On October 22, 2005, the Sierra Negra Volcano on Isla Isabela in the Galapagos Islands began erupting, sending ash as high as 7,600 meters (25,000 feet). By October 30, when the Moderate Resolution Imaging Spectroradiometer (MODIS) on NASA’s Terra satellite captured this image, the ocean to the west of the volcano was veiled in thick white volcanic haze. The haze formed as sulfur dioxide—a volcanic gas—mixed with oxygen and water in the atmosphere.
Red dots over the volcano mark where MODIS detected a region that was significantly hotter than its surroundings. The dots may indicate lava flows, hot ash and rock flows, or fires ignited by the erupting volcano.
The Galapagos Islands are a collection of volcanic summits poking their heads above sea level along the equator, west of South America. With the exception of Isla Isabela, each major island consists of a single volcanic summit. Isla Isabela, the largest in the archipelago, is composed of six volcanoes that merged above the water. The volcanoes are all shield volcanoes shaped like flattened domes with very gentle slopes. In contrast to volcanoes built from a combination of lava, rock, and ash flows, shield volcanoes are built exclusively from lava flows. Hardened black lava characterizes the islands, and the Sierra Negra’s name translates as “Black Mountain Range.”

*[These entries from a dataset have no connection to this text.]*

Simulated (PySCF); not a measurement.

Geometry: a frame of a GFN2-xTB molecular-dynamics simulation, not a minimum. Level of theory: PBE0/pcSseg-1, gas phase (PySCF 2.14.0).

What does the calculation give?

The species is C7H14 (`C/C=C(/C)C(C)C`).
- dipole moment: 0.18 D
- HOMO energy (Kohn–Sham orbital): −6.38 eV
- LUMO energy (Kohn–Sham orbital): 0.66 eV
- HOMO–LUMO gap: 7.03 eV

Geologically speaking, the islands are young, ranging in age from hundreds of thousands to several millions of years old. Some volcanoes are still forming, and the Galapagos remain one of the world’s most volcanically active regions. No land bridges have ever connected these volcanic summits to another landmass, and the nearest continent is several hundred miles away. Puzzling over the plants and animals that populated these islands helped the naturalist Charles Darwin develop his theory of natural selection.